How to deal with the incentive system in an agile team ?
For an organization, there’s something schizophrenic about valuing team work, wanting agility but sticking to individual objectives and assessments.
As highlighted in Build To Last genuine company values must permeate all aspects of the organization. Being agile also means putting teamwork first and that is quite incompatible with typical individual management by objectives and bonuses.
This is nothing new, many have already written about the subject
- Joel Spolsky : Incentive Pay Considered Harmful
- Daniel Pink : Drive : The Surprising Truth About What Motivates Us
- Alfie Kohn : Punished by Rewards: The Trouble with Gold Stars, Incentive Plans, A’s, Praise, and Other Bribes
- Jurgen Appelo : The Bonus System
The problem is you usually don’t have the choice ! Whether your team wants to or not, the chances are that your company already has a mandatory individual bonus scheme in place.
Our delegation initiative
As you might remember if you read my previous articles, our team decided to move to more self organization. After identifying the end of year evaluation as something that could be further delegated, we embarked on brainstorming sessions about how to do it.

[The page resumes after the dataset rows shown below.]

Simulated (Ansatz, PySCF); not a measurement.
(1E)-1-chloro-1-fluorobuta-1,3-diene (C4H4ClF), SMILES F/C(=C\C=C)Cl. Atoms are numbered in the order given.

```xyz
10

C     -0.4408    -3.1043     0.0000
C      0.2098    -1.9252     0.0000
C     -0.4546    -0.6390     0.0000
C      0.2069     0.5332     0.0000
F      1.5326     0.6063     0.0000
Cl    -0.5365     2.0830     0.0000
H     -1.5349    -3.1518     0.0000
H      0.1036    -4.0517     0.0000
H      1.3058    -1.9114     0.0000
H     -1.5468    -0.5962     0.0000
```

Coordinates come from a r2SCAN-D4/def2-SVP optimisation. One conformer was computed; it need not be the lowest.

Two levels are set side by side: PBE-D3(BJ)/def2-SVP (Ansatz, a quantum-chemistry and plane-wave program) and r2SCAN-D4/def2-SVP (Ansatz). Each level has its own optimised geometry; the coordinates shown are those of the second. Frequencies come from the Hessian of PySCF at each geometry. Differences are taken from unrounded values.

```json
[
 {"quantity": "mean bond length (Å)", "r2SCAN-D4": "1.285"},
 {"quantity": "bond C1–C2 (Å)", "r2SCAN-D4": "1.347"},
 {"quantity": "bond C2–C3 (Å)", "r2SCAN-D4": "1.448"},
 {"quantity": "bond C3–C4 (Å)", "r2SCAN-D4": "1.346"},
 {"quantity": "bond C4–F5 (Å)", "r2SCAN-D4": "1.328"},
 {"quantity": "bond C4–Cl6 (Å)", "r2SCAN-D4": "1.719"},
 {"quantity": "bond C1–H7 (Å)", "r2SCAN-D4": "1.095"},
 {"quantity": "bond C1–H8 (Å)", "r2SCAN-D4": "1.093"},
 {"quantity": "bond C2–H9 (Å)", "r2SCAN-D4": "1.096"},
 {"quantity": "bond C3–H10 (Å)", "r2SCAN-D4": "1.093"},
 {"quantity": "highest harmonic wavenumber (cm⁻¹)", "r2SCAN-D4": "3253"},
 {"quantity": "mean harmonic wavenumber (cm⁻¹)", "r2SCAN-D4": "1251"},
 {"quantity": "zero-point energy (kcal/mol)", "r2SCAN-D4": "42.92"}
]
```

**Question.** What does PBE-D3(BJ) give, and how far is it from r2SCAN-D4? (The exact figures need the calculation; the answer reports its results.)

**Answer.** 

We discussed quite some options during our workshops. Things like :
- What is the goal of the annual evaluation ?
- Should some people have a central role in the process ?
- Should we encourage efforts or results ?
- Should evaluations be public or private ?
- What’s at stack at the annual evaluation ?
- Should individual learning plans be part of the evaluation ?
What we came up with
As a guiding principle, we agreed to value efforts rather than results. Sometimes, results are independent of efforts, and through efforts, it is always possible to get the best of any situation, even if the best is not a good result in itself.
Throughout the year
We are all sharing the same team objectives :
- “the team finishes the prioritized epics” : we do regular epics prioritization sessions with our product owner and add the main epics to everyone’s objectives
- “work on the same subject as the whole team” : we have an overspecialization matrix that uses correlation to make sure that everyone touches the same parts of the system as the rest of the team
Every 2 months, we are doing 360° feedback sessions, for everyone to give continuous feedback to others.
Optionally, we setup Kudo boxes to give and receive thanks from others.
At the end of the year
When the time of the official end of year evaluation comes, we do 360°, 1 to 1 rating on the following topics.
- commitment & courage (doing not so fun work, find difficult compromises, say the truth, strive for quality work)
- helping others (giving a training, providing coaching, help others, do some evangelization)
- self improvement (taking feedback into account, improve technical skills, work on soft skills)
- team player (build friendly environment, contribute to team improvement, positive attitude, use a non violent communication)
Grades are signed, and anyone can ask someone else for a discussion about his grades.
Overall, everyone gets an average grade, which we use to suggest a company grade (below, achieved, exceeded) to the HR system. It then gets homogenized with the rest of the company, but this is then out of our control.
One thing that made this possible is also that after taking a close look at the company grade system, we saw that not so much was at stake … Provided we make sure everyone has what it takes to do the job, anyone can get an achieved evaluation by doing enough efforts. Getting an exceeded is like a bonus for a particular good year.
Last word
I’m pretty sure we could make this more simple in an environment with more end to end feedback (start-up or pizza teams) but we feel that our current alternative is a lot better than having the manager deciding everything on his own.